Optimization-based content and media selection
A user interaction context consists of a number of factors, including query expressions and conversation history. Any subtle variations of these factors, such as changes in data volume or query patterns, often require different response content or presentation media to be used. Since it may require a huge set of rules/plans to handle such diverse situations exhaustively, it is impractical to use conventional rule/plan-based approaches. Instead, we develop an optimization-based framework for content selection and media allocation, called IMPRESA (Intelligent Multimedia PRESentation Authoring) [Zhou-UIST04, Zhou-IUI05]. In this framework, we uniformly model all factors as presentation desirability/cost constraints (e.g., a presentation cost constraint derived from device properties). We then use optimization-based algorithms to maximize the satisfaction of all constraints. For example, we use a graph-matching algorithm to allocate media by maximizing the satisfaction of all allocation constraints [Zhou-IUI05]. As a result, our work optimizes the content and media selection by dynamically balancing a comprehensive set of factors. Moreover, our approaches can be easily extended to cover new situations, since adding a new constraint does not require modification of the underlying algorithms.
Example-based media-specific design
Similar to the reasons listed above, it is also impractical to use a rule/plan based approach to create media-specific outputs. Instead, we employ case-based learning to create both visual and verbal responses from a set of graphics and English sentence examples, respectively.
In particular, we have developed a natural speech generation system, called SEGUE (Spoken English Generation Using Examples), which can automatically produce natural and coherent spoken utterances in a conversational setting [Pan-INLG04]. SEGUE uses an existing sentence corpus to dynamically decide proper words, utterance structures, and sentence boundaries [Pan-ACL05] (e.g., how to generate multiple sentences to convey the intended content).

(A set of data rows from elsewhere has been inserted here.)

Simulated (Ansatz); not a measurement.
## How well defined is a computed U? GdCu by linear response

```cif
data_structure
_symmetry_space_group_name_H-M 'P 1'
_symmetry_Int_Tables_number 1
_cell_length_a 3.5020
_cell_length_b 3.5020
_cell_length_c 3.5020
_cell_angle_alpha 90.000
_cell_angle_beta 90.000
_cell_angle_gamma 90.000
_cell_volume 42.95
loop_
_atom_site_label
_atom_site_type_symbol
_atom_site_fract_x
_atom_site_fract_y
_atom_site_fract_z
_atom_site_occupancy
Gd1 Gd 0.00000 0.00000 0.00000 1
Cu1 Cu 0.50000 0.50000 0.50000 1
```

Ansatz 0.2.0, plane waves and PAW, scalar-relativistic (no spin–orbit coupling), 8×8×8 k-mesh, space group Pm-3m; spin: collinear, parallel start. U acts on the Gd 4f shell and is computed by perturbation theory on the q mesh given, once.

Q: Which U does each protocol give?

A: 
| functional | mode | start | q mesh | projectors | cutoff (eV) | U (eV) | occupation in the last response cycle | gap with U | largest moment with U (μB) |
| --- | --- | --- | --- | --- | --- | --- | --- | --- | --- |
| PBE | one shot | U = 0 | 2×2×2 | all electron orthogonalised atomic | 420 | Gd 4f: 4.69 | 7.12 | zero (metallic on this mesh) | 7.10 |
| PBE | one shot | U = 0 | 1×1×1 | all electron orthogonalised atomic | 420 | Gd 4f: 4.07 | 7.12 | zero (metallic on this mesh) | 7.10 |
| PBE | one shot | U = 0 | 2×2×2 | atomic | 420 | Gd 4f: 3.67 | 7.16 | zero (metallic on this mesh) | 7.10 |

Similar to SEGUE, we have developed IMPROVISE*, which is an extension of a previous planning-based graphics generation system IMPROVISE, to produce coherent, rich visual output. Unlike IMPROVISE, IMPROVISE* can cover much more dynamic user interaction situations and deal with large and complex data sets by learning from and combining existing graphics examples [Zhou-IJCAI03].
Our learning engines for both SEGUE and IMPROVISE* not only can reuse suitable examples, but they can also compose new forms of outputs by dynamically combining different example fragments [Pan-INLG04,Zhou-IJCAI03]. As a result, we can cover a wide range of interaction situations using only a small number of examples. For example, IMPROVISE* uses about 20 visual examples and SEGUE uses around 200 sentence examples for our real estate application that covers 25+ concepts, each with a number of attributes (e.g., a house has 40 attributes). The usage of a small example set helps to set up a system quickly. Moreover, we can easily extend a system's capability by adding new examples. Nonetheless, a case-based learning engine alone is inadequate in meeting all our needs. For example, it is inefficient to use case-based learning to abstract sentence aggregation rules, since it would require a large number of examples. Similarly, case-based learning is inefficient in learning precise visual arrangements (e.g., exact positions and sizes). Thus, we use case-based learning to learn overall presentation structures (e.g., visual or sentence structure) and use other approaches to fine tune presentation details (e.g., layout).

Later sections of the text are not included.